Extinction, scattering and absorption cross-sections for a periodic array


I am trying to obtain extinction, scattering and absorption cross-sections for a periodic array of metal nanorings.

In the mie scattering example, there are two analysis monitors, ‘Total’ and ‘scat’ enclosing the metal structure, and the whole system is inside the FDTD simulation region. And the TFSF source is sandiwiched between the ‘Total’ and ‘scat’ monitors.
For a periodic array, I changed the FDTD region to include only the unit cell and changed the input source to a plane wave source, but here is where I get confused with the set up for the monitors. How do I construct the monitors in this case to obtain the scattering and absorption cross-sections if the FDTD region is not enclosing the whole system but just the unit cell? Could you have to look at my .fsp file and explain how I should modify it to make it work?

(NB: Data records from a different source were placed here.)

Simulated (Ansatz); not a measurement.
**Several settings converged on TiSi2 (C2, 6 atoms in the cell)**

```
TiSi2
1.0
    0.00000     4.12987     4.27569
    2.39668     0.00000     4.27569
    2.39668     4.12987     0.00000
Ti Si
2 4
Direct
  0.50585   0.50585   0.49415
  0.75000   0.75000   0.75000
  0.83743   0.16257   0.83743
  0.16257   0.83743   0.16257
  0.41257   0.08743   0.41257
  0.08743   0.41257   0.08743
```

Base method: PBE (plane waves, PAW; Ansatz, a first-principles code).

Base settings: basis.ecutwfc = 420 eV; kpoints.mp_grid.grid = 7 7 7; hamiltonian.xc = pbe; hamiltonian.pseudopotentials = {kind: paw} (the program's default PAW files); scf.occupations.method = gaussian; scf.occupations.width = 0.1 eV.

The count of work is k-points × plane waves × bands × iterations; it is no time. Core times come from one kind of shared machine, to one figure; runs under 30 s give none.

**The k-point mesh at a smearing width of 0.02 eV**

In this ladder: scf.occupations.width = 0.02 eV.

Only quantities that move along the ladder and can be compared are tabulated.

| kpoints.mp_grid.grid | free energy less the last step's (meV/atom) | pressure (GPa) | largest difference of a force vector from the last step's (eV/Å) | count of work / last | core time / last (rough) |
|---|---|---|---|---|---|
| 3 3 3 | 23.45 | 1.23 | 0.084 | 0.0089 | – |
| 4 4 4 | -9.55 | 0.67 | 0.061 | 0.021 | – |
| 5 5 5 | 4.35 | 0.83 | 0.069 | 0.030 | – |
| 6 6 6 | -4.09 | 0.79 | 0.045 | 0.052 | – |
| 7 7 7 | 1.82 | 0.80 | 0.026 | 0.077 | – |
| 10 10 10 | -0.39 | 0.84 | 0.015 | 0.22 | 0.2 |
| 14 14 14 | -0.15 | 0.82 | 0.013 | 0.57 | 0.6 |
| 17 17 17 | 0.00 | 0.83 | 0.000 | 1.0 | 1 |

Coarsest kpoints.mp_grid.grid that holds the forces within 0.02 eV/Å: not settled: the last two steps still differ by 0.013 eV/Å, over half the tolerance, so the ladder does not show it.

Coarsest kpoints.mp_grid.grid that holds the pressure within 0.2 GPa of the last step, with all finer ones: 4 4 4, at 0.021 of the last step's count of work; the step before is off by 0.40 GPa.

Sorry for the inconvenience,

Sean Park

MNR_Array_extinction.fsp (318.1 KB)

Hi, @hc.park !

Because of the structure geometry, you can’t get a unit cell with no elements touching the boundary ( in the framework of the Cartesian coordinate system). In turn, the requirement for usage of the TFSF source is the uniform index profile along the boundary, so that it is of no use in your case.

I suggest using pre-written scripts from the optical power analysis group:

Also, you might be interested in calculating s-parameters, for which there is corresponding script in the advanced analysis category: https://kb.lumerical.com/en/layout_analysis_advanced_tool.html

If having problems with your simulation, don’t hesitate to write.

Hi @hc.park and @msaygin,

For periodic structures the TFSF source is usually not required, unless you are interested in scattering in the specular direction, which requires removing the specular reflection from the substrate. In most cases a regular plane wave source is appropriate.

In your setup, the monitor above the source (“Reflection”) gives you the fraction of the source power reflected by the structure. Since the source power is integrated over one unit cell, the fraction you get can be interpreted as a cross section relative to the area of the unit cell. For example, if the reflected power is 10%, this means that the reflection cross section is 10% of the unit cell area. The same applies to other quantities like absorption. You just need to measure it as you would normally do, and interpret the fraction as a fraction of the unit cell area.

Hope this helps!

Hello, @fgomez and @msaygin thank you for the comment. I will assume the setup is correct and see what I can obtain from it.